By Judith Costello
Washington, D.C., is an overwhelming city for country folks like us.
Going there made me feel a bit like those hillbillies-go-to-the-big-city TV shows of the 1960s! It’s a place that defines worldly success.
There we were — Peter and I — staying at the University of Maryland, where 36,000 kids attend school, riding the high-speed Metro, seeing the monuments. Peter, age 13, was in the nation’s capital to compete in National History Day.
There were spiritual lessons for us on this trip (there are always lessons, aren’t there?) A big one was to recognize where success comes from. The second was a lesson just for me.
Before going to D.C., Peter won third place in a regional competition and then first place in the state competition for his performance about James Naismith, who invented the game of basketball. The story he told is about Naismith’s strong faith background that infused his ideas about sports.
The process of putting together this performance took a full year out of Peter’s short life. The urge to quit crept in often. The work was tedious at times. And he wondered how the judges might react to his “sermon” scene. Would that turn them off?
Prayer became the scaffolding around the building of this project. Without that support structure, the project would probably never have been completed. God was the builder. Peter was the vessel.
At the national competition we prayed often. Peter shined. He made it into the finals and placed 13th in the nation. He also received an Outstanding State award. It was exhilarating for him to achieve a measure of success in a competition he didn’t even know about last summer.
Then came the hard part for me. His dad showed up at the last minute. After taking me to court every year for eight years, while ignoring all of the children’s projects and accomplishments, the kids’ dad decided to come for the big event.
As he walked along beside me at one point he said, “Peter gets his creativity from you. But, his poise under pressure — that must come from my family.”
I surprised myself by answering calmly, “His poise comes from the Holy Spirit.”
I’m glad I said that rather than something mean-spirited. I didn’t realize the truth of it until the words came out of my mouth. It’s the presence of the Spirit that gives strength and courage. It’s the Spirit that allowed me to stay calm even though I was in emotional turmoil on the inside.
Peter grew in stature in his dad’s eyes because he was in D.C. And that’s good. It will make it easier for Peter.

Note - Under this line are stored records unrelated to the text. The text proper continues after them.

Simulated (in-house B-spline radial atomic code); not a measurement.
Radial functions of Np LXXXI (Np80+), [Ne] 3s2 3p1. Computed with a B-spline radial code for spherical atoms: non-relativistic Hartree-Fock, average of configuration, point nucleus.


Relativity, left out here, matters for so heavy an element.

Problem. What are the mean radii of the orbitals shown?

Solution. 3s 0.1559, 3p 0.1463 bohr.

But we need to remember that the success we really should strive for isn’t worldly. The goal is to keep that scaffolding in place and clear a space inside our souls. Then the building that goes up is God’s design. Not our own. Whether the building is a masterpiece according to worldly definitions or not, is not the point.
I’m glad I’m not in D.C. often. The small town life makes praying come more spontaneously. But the building of Peter’s life is underway. How the construction goes is in God’s hands.